MURRAY — Cooper Bateman has listened to Scott Cate preach about how football is actually teaching the 17-year-old how to succeed in business more times than he can count.
Now the Cottonwood High quarterback is relying on the lessons he learned from those discussions as he navigates losing Cate as a coach.
The Granite School District's decision to amend a rule governing donations from private citizens ended Cate's 13 years as the Colts' offensive coordinator on Monday. The policy, which the Granite School Board will vote on in final form at their next meeting July 10, precludes donors who give more than $499 over the course of a season or year from serving in a coaching, supervising or organizing capacity or "exerting any other direct or indirect influence over students, teams or any other school program or function."
Parents who gathered a half hour before a meeting with newly hired head coach Greg Croshaw were disappointed that no district official was on hand to answer questions about the rationale for the change.
"This discussion has been going on for quite a while," Mike Fraser, assistant superintendent over school accountability service, told the Deseret News Thursday morning. "The thing that got most of our attention right now, were those things happening at Timpview High School."
Fraser, who was a football coach at Granger and Hunter High Schools as well as a principal at Hunter, said high school athletics has changed dramatically in the last decade as boosters have offered more financial support than educational administrators ever anticipated or experienced in the past. The audits of Timpview's football program raised a lot of questions for administrators — as well as coaches — and it prompted the state to audit a number of programs statewide, the results of which are not complete yet.
In the Granite District, officials examined how people donate, some of which will change slightly, and how those donors should be allowed to interact with the schools and programs they support.
Fraser said it would be easy to turn a blind eye to what happened at Timpview, but instead, they're hoping to learn from the situation and subsequent investigations.
"This keeps the district out of harms way, as it protects the people who are making decision about kids and the opportunities they have," said district spokesman Ben Horsley.
That's the change that ended Cate's affiliation with Cottonwood — a school he chose to help because "it was my neighborhood school," he said Thursday afternoon.

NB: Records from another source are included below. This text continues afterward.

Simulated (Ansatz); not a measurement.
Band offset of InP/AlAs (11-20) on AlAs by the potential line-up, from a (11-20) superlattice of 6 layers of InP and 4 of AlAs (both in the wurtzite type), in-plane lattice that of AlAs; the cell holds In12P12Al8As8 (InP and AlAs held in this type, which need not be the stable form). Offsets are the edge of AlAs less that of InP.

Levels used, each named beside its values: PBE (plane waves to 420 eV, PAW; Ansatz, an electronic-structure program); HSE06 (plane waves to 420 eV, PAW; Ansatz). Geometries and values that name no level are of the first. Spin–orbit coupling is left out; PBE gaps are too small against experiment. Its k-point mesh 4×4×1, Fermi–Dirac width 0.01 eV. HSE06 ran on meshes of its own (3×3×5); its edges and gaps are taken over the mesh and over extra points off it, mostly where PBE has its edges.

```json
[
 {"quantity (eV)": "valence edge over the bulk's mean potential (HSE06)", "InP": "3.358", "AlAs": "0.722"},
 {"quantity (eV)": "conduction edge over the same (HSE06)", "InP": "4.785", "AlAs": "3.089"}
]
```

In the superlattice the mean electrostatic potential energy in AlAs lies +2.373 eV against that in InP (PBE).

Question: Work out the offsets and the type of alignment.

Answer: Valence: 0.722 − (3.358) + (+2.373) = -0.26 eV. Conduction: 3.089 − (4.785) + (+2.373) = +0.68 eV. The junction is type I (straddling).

While district officials say the rule changes protect the integrity of how and why students make teams or earn playing time, Cate said having him pay for the needs of the program, which both he and the district estimate to be somewhere between $4 and $5 million, actually gave coaches more protection.
"Freedom from undue influence is what I hoped to give the coaches," said Cate, whose three children graduated from Cottonwood. "I took all of the influence out of high school sports. We didn't need to suck up to parents or fund-raise with businesses."
Cate said the unwillingness of public education administrators to pay coaches a reasonable salary, but then expect them to coach year-round, fund-raise and help student athletes with the recruiting process is hypocritical.
"Somebody has to step up and say this is important to our community," Cate said. "Or we say what it is. You know what, parents, throw a ball out in August and don't expect anything else."
Cate was meeting with Cottonwood football players about the death of offensive line coach Mike Gallegos, who was killed by an alleged drunk driver on Saturday morning, when he received a call from Granite School District's superintendent asking him to come to a meeting. At that meeting, he was thanked for his generosity and told of the new rule. He said he was baffled at the move because there are other ways to deal with the situation that don't turn people like him away.
"I'm not a booster," said Cate. "I'm there 100 percent to promote the kids, to help them get ready to go to college."
He said he chose to invest his time and money in a high school football program because he loves the game. His own parents were teachers and his father was his high school football coach. When he moved to Utah, he had no affiliation with any school and chose Cottonwood because it was his neighborhood school.
"People told me to go to Skyline," he said. "But this isn't about winning for me. It's about working with kids. It's my religion. I built a church so kids could learn."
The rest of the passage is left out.